Sometimes though, they get interrupted, maybe by volcanic lava flowing down the valleys (western Victoria - the Newer Volcanics did this and buried old river valleys - these became "deep leads").
Other times mountain building happens - the folding and faulting pushes rocks up, and that can take these ancient valleys with them. What you see today is not the surface gravel like you see in modern rivers, it's the the deeper material - if you drilled down into a deep valley system you would find that gravel becoming a consolidated rock "conglomerate" - and that's often what these uplifted ancient valleys are.
In other situations, river valley systems get buried deeply and hot fluids pass through them to create weird metamorphic conglomerate material that's full of gold! Witwatersrand Basin the prime example - Ventesdorp Contact Reef is a classic of this...
Ahhhh too much to type on my phone lol
 
1612075126_inverted.jpg


Inversion of relief occurs when materials on valley floors are, or become, more resistant to erosion than the adjacent valley slopes. As erosion proceeds, the valley floor becomes a ridge bounded by newly formed valleys on each side.
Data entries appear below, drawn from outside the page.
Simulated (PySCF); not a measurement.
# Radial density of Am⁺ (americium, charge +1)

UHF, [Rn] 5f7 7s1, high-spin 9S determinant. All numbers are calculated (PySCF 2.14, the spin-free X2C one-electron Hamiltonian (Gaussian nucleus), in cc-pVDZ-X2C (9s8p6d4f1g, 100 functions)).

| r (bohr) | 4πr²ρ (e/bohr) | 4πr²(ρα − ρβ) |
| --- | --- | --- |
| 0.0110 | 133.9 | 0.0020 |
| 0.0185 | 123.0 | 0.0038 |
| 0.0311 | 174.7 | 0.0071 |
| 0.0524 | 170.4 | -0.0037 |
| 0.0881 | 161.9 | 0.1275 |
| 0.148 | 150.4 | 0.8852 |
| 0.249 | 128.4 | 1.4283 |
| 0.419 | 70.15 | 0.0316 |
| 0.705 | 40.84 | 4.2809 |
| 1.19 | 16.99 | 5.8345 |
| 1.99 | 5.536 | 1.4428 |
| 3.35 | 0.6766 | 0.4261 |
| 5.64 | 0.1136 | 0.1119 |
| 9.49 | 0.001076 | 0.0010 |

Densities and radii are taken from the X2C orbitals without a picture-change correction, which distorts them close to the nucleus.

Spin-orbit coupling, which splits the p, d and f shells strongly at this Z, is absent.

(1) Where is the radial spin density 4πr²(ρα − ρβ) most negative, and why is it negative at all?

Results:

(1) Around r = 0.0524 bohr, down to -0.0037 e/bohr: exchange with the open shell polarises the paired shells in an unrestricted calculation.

(2) (PDF) Inversion of reliefA component of landscape evolution. Available from: https://www.researchgate.net/public..._of_relief-A_component_of_landscape_evolution [accessed Jan 31 2021].

It does not have to be a lava flow - sometimes it can be the river gravels themselves that are more resistant.

This is what the area looks like in 3D (the cleared area is the ridge or plateau - because it is flat and the lava soil is fertile, it is the only part of the area farmed)
1612076085_bullengarook_plateau.jpg


A 3D view looking east, So the lava that now forms the ridge top once flowed down a valley

1612076389_bullengarook_plateau_from_west.jpg
 
Western Victoria is a fascinating example of a whole bunch of geological phenomena. But the Newer Volcanics are particularly spectacular in their coverage
 
Perfect example: Dollys Creek. River wash under a few inches of topsoil at the top of the hills, clay at the bottom of the hills....someone must have tried to turn Dollys upside down to shake the gold out?
 
A-team said:
Perfect example: Dollys Creek. River wash under a few inches of topsoil at the top of the hills, clay at the bottom of the hills....someone must have tried to turn Dollys upside down to shake the gold out?
Just an old river bed that other streams have cut below, leaving it perched high and dry.
 
aussiefarmer said:
Some of the places I have found alluvial gravel makes me believe they are parts of old glaciers before the world changed shapes.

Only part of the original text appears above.